A quarter wave at 146mhz will also show a decent match at 450 but the takeoff angle is high. Simple, small and rugged though.
 
Agree with chupacabra. I got a spectrum analyzer and was really shocked how bad (inefficient) a lot of dual band antennas are. Pick your main freq and get a matched antenna. Don't get me started on HT antennas.
 
Agree with chupacabra. I got a spectrum analyzer and was really shocked how bad (inefficient) a lot of dual band antennas are. Pick your main freq and get a matched antenna. Don't get me started on HT antennas.
This is one of the reasons we stopped trying to come up with a dual-band radome antenna. Like in Oz, lots of folks are running two single bands with a band pass switch with better performance.
 
This is one of the reasons we stopped trying to come up with a dual-band radome antenna. Like in Oz, lots of folks are running two single bands with a band pass switch with better performance.
You pick your poison to some extent.

Say you're running a pair of monoband antennas that you combine using a diplexer. You have insertion loss and an extra layer of connectors.

If you use a switch instead of passive filters you can reduce some of the loss but then you can't work both bands simultaneously.

I have antennas done both ways, a plain Larsen dual band (I like the NMO2/70) and two monoband coupled with an MFJ-916. Both work. But then again I don't see any particular issue with my Larsen mounted on an NMO punched in the middle of my roof (this is not an insignificant detail). SWR sweep shows nothing concerning and the on-the-air performance meets expectations.

Honestly, there's more important things to worry about than this. Using a dual band from a major brand that doesn't make ridiculous claims is going to work fine. The dual or more band antennas that claim super gain and have several coils are probably going to disappoint, though.

But there's nothing wrong with the basic concept of an antenna covering multiple bands. Cellphones and WiFi devices rely on the principle of using collinear coils to make an antenna work on multiple bands.
 
A dual band is 1/2 wave length on 2m and does not need a grounded mount
 
Say you're running a pair of monoband antennas that you combine using a diplexer. You have insertion loss and an extra layer of connectors.

Yup, there is absolutely loss through the switch/diplexer. As much as the attenuation in a dual-band antenna? Or course depends on the resonating bands for sure.

The dual or more band antennas that claim super gain and have several coils are probably going to disappoint, though.

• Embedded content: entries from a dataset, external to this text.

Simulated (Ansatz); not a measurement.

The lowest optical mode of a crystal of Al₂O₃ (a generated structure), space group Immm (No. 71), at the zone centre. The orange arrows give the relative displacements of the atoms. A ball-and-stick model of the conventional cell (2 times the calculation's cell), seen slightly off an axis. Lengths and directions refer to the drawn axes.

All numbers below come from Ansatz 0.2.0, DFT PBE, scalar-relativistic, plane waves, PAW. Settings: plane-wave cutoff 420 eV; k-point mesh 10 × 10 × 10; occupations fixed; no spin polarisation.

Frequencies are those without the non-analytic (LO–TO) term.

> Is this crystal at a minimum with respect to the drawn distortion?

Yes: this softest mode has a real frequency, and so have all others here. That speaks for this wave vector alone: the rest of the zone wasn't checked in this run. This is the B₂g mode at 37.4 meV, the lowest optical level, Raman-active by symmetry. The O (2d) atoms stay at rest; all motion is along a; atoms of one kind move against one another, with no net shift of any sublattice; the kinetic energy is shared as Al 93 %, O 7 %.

The gain game is weird. We keep the inductor low (yes, with drawbacks on that) but don't coil along the radiating length.
 
Yup, there is absolutely loss through the switch/diplexer. As much as the attenuation in a dual-band antenna? Or course depends on the resonating bands for sure.
There would be no attenuation unless something is broken or not tuned. Depending on how a diplexer is made the losses would be similar to those in a matching or phasing elements.

If a multiband whip isn't tuned then it will show attenuation across your frequencies of interest. That's a design or construction issue, not a technical or theoretical one. As you go from one to two to more bands of coverage your margin of error for getting everything right is smaller. But a simple dual band with a coil in the middle intended to make a loaded whip on 2m (perhaps 1/2λ) and collinear or phased elements (perhaps two 5/8λ) on 70cm is well understood.

The antenna itself usually has enough gain to offset loses and ideally is slightly positive. No SWR sweep can tell you this overall performance. It can only show network losses or lack of them and antenna impedance, which ideally matches your expected impedance.

The special gain case would be a 1/4λ monopole that is considered unity gain. Any matching losses could be viewed as mathematically attenuation. But this antenna is actually 2.15 dB of gain over an isotropic antenna, so has gain in the real world depending on your reference (2.15 dBi vs 0 dBd).
The gain game is weird. We keep the inductor low (yes, with drawbacks on that) but don't coil along the radiating length.
That's a simplification, but generally yes loading coils should be at the feedpoint or center of an antenna with capacitance at the end, if you wish to use it.
 
Stumbled upon this thread, so something like this (to boost my AT&T and Verizon signals), is not worth it?

I was thinking of pairing this GME Antenna with a cell booster ..
 
Stumbled upon this thread, so something like this (to boost my AT&T and Verizon signals), is not worth it?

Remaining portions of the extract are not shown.